I just bought a new laptop (a Lenovov V570) with Windows 7 installed to be used as a server, however, the laptop hibernates after being idle for 3-5 hours.

I changed the power management settings so that the computer never sleeps, but it still hibernated itself.

I read a lot of questions about this issue and most of them seemed to be related to overheating, so I tried using a cooling pad with the computer to see if it wouldn't sleep. So far none of these ideas have worked.

I left it on overnight and then read the Windows event logs the next morning. The sleep event log said: The system is entering sleep. Sleep Reason: System Idle.

Is there a way to stop the system from sleeping after idling for a certain amount of time?

  • Often laptops come with manufactorers own power management software that overrides windows settings. Can you look through the menus to see if this is the case here?
    – Paul
    Jun 14 '12 at 13:43
  • 1
    I'd say the main issue here is that you bought a laptop to be used as a server. It's not even a business class laptop.
    – Bon Gart
    Jun 14 '12 at 15:15

Open the control panel, go to Power Options and click Change plan settings. Then click on Change advanced power settings. Check all settings there, you should find the one which causes the idle shutdown.

A guide to changing the power settings can be found here.

  • I never thought to look in advanced settings, because I thought I'd already tried that. It works perfectly now. Thanks for your answer! Jun 15 '12 at 18:13

Lenovo has its own power settings etc.

Check on the task pane near the clock below. Change the Power Settings to never sleep.


It is in the Power Management Advanced Settings tab where Windows still, unfortunately, has hidden all these check boxes in a list format.

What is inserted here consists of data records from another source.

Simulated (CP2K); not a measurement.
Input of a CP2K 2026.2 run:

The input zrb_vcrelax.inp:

The one you want is under:

Sleep > Hibernate After

You can actually type "Never" in there for the plugged in setting.


I am not sure if this is the cause of your specific problem, but a very similar issue gave me more grief than you can imagine. I noticed it was quite common to find my computer completely shut down when left for a longer period of time (an hour or more). This helped me to lose many hours of university work, and when I built a 3D printer, allowing the computer to idle ensured that the computer would shut down and the print would fail. This was getting to be very frustrating.

Of course I looked at everything, windows power options, BIOS power settings, all hardware was stress tested and checked, computer was cleaned, (as I built this computer entirely myself I was a little concerned I had power supply issues or managed to damage the CPU somehow). Despite checking all I could think of, the issue continued.

I checked the event viewer for the 4th time and noticed that Norton was running right before the power would go out. I had already disabled Norton from running tasks automatically (or so I thought).

Turns out that if you mess around in the settings of Norton long enough, and individually edit each scan etc, you will probably find, like I did, that Norton was scheduled to run some crappy scan, only when idle, and then shut the computer off when finished.

Hence no error messages, no power problems, cooling issues, yada yada.

I really hope this helps anybody who is dealing with this frustrating issue.

  • This is a rant, with an extremely vague suggestion at the end of it. Please edit your answer to remove all the redundant information and give more detail about how to actually fix the problem. Sep 5 '15 at 23:20

Please confirm that whether your laptop runs 24 hours. and when you restarts the laptop is it used to be a new start or like from hibernation mode. You can follow "Speakr's" method. b ut remember laptop are not made to be used as servers or a game station.